The sales of Standard Definition products accounted for 34% of total revenue from IPTV set-top boxes during the second quarter of 2010. The quantity of Standard Definition models accounted for 57% of total IPTV set-top boxes sold. We expect the sales mix of High Definition IPTV set-top boxes and Standard Definition set-up boxes will approach 40% to 60% in quantity on a going-forward basis.
Sales of cable TV network equipments
Sales of cable TV network equipments amounted to $19.8 million for the first half of 2010, an increase of $5.3 million or 36.6% compared with $14.5 million for the same period in 2009. Chinese government policy encouraged the continued integration of telecommunications networks, cable TV networks and the Internet in 2010. Accordingly, the regional TV broadcast stations increased the rate of system-wide upgrades in order to conform to the government mandate of provincial-wide uniform networks. As a result, we achieved a significant increase in sales of cable TV network equipment.
GPS Products:
We entered into GPS related business in the fourth quarter of 2009 whereas there were no revenue from GPS operations in the first half of 2009.

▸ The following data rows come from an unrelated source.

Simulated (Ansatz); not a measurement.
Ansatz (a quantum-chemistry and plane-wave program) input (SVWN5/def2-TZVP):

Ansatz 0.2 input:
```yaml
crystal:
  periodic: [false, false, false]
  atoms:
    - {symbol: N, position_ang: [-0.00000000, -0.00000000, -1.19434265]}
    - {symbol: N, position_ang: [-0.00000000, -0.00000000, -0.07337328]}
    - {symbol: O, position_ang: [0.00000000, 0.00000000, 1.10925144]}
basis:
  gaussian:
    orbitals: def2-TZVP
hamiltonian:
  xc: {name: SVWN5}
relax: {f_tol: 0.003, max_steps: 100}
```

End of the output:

Revenue from sales of GPS devices was $6.7 million for the first half of 2010 including GPS related service fees amounted to $2.1 million in revenues for the same period. GPS related services include installation service and subscription service for tracking and locating (positioning).
Cost of Sales
Cost of sales was driven primarily by procurement costs, given that our products sold are purchased from suppliers on a turnkey basis. Total cost of sales was $37.7 million in the first six months of 2010, compared to $35.0 million during the same period in 2009, representing an increase of approximately $2.7 million or 7.7%. The 7.7% increase in cost of sales was lower than the 20.9% increase in sales revenue. The primary reason for the increase in gross profit margin was that the newly launched GPS business and Standard Definition IPTV set-top boxes had higher gross margins than both Cable TV network equipments and High-Definition IPTV set-top box products sold in the second quarter of 2009.
For the first half year of 2010, cost of sales related to cable TV equipment and GPS devices sold were $32.3 million and $5.3 million, respectively, and represented 85.7% and 14.1% of total cost of sales, respectively.
The cost of cable TV network equipments sold was $16.3 million in the first two quarters of 2010, compared to $12.4 million during the same period in 2009, representing an increase of approximately $3.8 million or 31%. The increase in cost was lower than the 36.6% increase in sales revenue.
The cost of IPTV set-top boxes sold was $16 million in the first half year of 2010, compared to $22.5 million during the same period in 2009, representing a decrease of approximately $6.5 million or 29%. The decrease in cost was significantly lower than the 20% decrease observed in sales revenue, mainly driven by the recently introduced Standard Definition IPTV set-top boxes, which carry a higher gross margin.
Regarding the recently launched GPS business, the cost of products sold and service was $5.4 million. No GPS-related products or services were offered during the same period in 2009.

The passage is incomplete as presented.